That’s amazing (thoiugh not in a good way)! I assume that alternatives are available.
There are two reasons I have a landline – for redundancy in case of emergency, and for convenience – I love my desktop speakerphone. I realize that there are ways to interface your entire house phone system with your cell phone. In fact I even have such a gadget that connects to my cell phone via Bluetooth. But it still leaves a single point of failure in case of emergency. I have a heart attack and drop my wonderful amazing smartphone into the toilet. Then what?
Most smartphones are waterproof these days, assuming you’re willing to reach in.
But point taken, a smartphone can break or run out of batteries. In my house, I have a phone, my wife has a phone, my Apple watch works as a phone (and will automatically call 911 in the event of a fall!) and either of our laptops or tablets can be used for wifi calling. I have more redundancy now than I technically had when I last had a landline, maybe 20 years ago or more.
I definitely still have a desktop. I even just bought a new one a few years ago after my old one finally died after a dozen years. If fact I am one of those, “Important purchases/online transactions must be done on the desktop” types even though that makes less and less rational sense with every passing day.
I share your disdain of complex work on a phone. But my tablet w keyboard is the complete equivalent of a desktop from 10 years ago.
How does a big box under a desk do anything for you just because it’s a big box?. And especially if the big box is 10 years old and slower than a modern wristwatch?
Could you explain what the difference is? Is it just that you have trouble reading the screen or hitting the keys on a phone? That’s totally understandable, but just in terms of making online purchases I don’t see why the size of computer you do it on makes any difference.
Back when I had a landline, I had a mix of wired & cordless phones in the house. While a cordless was usually in the appropriate base, I always knew where the wired devices were if I had an emergency where seconds count. While I rarely need to search more than one minute, I frequently don’t know exactly where my cell phone is in the house at any given point in time.

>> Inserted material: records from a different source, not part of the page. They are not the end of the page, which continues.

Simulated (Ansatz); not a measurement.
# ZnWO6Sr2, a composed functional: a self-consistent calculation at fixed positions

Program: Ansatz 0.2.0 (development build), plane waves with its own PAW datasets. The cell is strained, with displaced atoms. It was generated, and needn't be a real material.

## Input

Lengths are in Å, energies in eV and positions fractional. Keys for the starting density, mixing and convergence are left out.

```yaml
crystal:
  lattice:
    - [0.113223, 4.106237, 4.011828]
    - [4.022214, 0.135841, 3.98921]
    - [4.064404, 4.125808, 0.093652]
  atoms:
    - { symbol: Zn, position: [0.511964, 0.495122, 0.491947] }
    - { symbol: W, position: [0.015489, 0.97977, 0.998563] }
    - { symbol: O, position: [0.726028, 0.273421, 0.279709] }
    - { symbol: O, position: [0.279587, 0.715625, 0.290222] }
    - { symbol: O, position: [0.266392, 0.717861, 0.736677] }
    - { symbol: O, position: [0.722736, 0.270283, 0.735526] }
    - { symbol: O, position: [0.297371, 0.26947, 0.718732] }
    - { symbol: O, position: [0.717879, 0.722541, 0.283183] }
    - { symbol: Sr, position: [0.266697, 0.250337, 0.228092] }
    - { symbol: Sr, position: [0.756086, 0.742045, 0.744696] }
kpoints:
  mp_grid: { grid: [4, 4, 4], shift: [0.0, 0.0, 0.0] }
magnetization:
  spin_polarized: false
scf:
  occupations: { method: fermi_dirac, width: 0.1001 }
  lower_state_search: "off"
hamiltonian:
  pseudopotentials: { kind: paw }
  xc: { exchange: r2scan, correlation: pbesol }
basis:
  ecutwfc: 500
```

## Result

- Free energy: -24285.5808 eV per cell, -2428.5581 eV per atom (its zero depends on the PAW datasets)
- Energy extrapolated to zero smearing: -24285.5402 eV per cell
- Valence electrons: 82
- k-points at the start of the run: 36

A large internal HDD for photo storage. As a photographer/videographer, I have many TB of storage, which means I need a commercial/business plan to store all of that in the cloud, which gets to be expensive. Backed up to multiple drives, including one off site in case of some disaster at the house. From the moment I take a photo on the camera, it’s a minimum of two places at all times because the memory cards are set to mirror.
So I’m going to rely on the alleged waterproofing of Chinese manufacturers to save my life? No thanks. Nor, in an emergency, do I want to rely exclusively on a cell phone that I may have misplaced somewhere, or forgotten in the car, or had been eaten by the dog.
The idea of telephones in every room was invented more than half a century ago and it’s not obsolete, IMHO.
Lacking the redundancy of wives and multiple cell phones and Apple watches, my point stands. In my current situation I would have limited means of communicating for emergency help. It’s very very good to have a cell phone. It’s not so good, in my situation, to have it as your only means of emergency communication.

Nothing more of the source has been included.